I have a conceptual question on building a histogram on the fly with Python. I am trying to figure out if there is a good algorithm or maybe an existing package.
I wrote a function, which runs a Monte Carlo simulation, gets called 1,000,000,000 times, and returns a 64 bit floating number at the end of each run. Below is the said function:
def MonteCarlo(df,head,span):
# Pick initial truck
rnd_truck = np.random.randint(0,len(df))
full_length = df['length'][rnd_truck]
full_weight = df['gvw'][rnd_truck]
# Loop using other random trucks until the bridge is full
while True:
rnd_truck = np.random.randint(0,len(df))
full_length += head + df['length'][rnd_truck]
if full_length > span:
break
else:
full_weight += df['gvw'][rnd_truck]
# Return average weight per feet on the bridge
return(full_weight/span)
df
is a Pandas dataframe object having columns labeled as 'length'
and 'gvw'
, which are truck lengths and weights, respectively. head
is the distance between two consecutive trucks, span
is the bridge length. The function randomly places trucks on the bridge as long as the total length of the truck train is less than the bridge length. Finally, calculates the average weight of the trucks existing on the bridge per foot (total weight existing on the bridge divided by the bridge length).

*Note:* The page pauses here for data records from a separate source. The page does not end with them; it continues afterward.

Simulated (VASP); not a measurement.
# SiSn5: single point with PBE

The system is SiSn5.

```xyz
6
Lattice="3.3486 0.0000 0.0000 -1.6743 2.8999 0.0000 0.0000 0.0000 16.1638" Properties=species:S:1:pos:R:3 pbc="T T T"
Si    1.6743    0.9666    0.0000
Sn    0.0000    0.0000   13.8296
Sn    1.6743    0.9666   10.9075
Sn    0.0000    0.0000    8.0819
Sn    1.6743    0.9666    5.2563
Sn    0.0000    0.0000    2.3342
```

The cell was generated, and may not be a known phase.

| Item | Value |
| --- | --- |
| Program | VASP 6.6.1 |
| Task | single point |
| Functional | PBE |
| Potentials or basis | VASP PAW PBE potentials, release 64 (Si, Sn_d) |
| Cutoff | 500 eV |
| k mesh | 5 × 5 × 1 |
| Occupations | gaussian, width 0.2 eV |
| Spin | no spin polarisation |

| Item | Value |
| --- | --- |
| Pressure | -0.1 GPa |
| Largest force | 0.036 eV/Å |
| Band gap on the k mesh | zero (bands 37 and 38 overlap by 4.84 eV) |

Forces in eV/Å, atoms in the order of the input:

As a result I would like to build a tabular histogram showing the distribution of the returned values, which can be plotted later. I had some ideas in mind:
Keep collecting the returned values in a numpy vector, then use existing histogram functions once the MonteCarlo analysis is completed. This would not be feasable, since if my calculation is correct, I would need 7.5 GB of memory for that vector only (1,000,000,000 64 bit floats ~ 7.5 GB)
Initialize a numpy array with a given range and number of bins. Increase the number of items in the matching bin by one at the end of each run. The problem is, I do not know the range of values I would get. Setting up a histogram with a range and an appropriate bin size is an unknown. I also have to figure out how to assign values to the correct bins, but I think it is doable.
Do it somehow on the fly. Modify ranges and bin sizes each time the function returns a number. This would be too tricky to write from scratch I think.
Well, I bet there may be a better way to handle this problem. Any ideas would be welcome!
On a second note, I tested running the above function for 1,000,000,000 times only to get the largest value that is computed (the code snippet is below). And this takes around an hour when span = 200
. The computation time would increase if I run it for longer spans (the while loop runs longer to fill the bridge with trucks). Is there a way to optimize this you think?
max_w = 0
i = 1
while i < 1000000000:
if max_w < MonteCarlo(df_basic, 15., 200.):
max_w = MonteCarlo(df_basic, 15., 200.)
i += 1
print max_w
Thanks!
Here is a possible solution, with fixed bin size, and bins of the form [k * size, (k + 1) * size[. The function finalizebins returns two lists: one with bin counts (a), and the other (b) with bin lower bounds (the upper bound is deduced by adding binsize).
import math, random
def updatebins(bins, binsize, x):
i = math.floor(x / binsize)
if i in bins:
bins[i] += 1
else:
bins[i] = 1
def finalizebins(bins, binsize):
imin = min(bins.keys())
imax = max(bins.keys())
a = [0] * (imax - imin + 1)
b = [binsize * k for k in range(imin, imax + 1)]
for i in range(imin, imax + 1):
if i in bins:
a[i - imin] = bins[i]
return a, b
# A test with a mixture of gaussian distributions
def check(n):
bins = {}
binsize = 5.0
for i in range(n):
if random.random() > 0.5:
x = random.gauss(100, 50)
else:
x = random.gauss(-200, 150)
updatebins(bins, binsize, x)
return finalizebins(bins, binsize)
a, b = check(10000)
# This must be 10000
sum(a)
# Plot the data
from matplotlib.pyplot import *
bar(b,a)
show()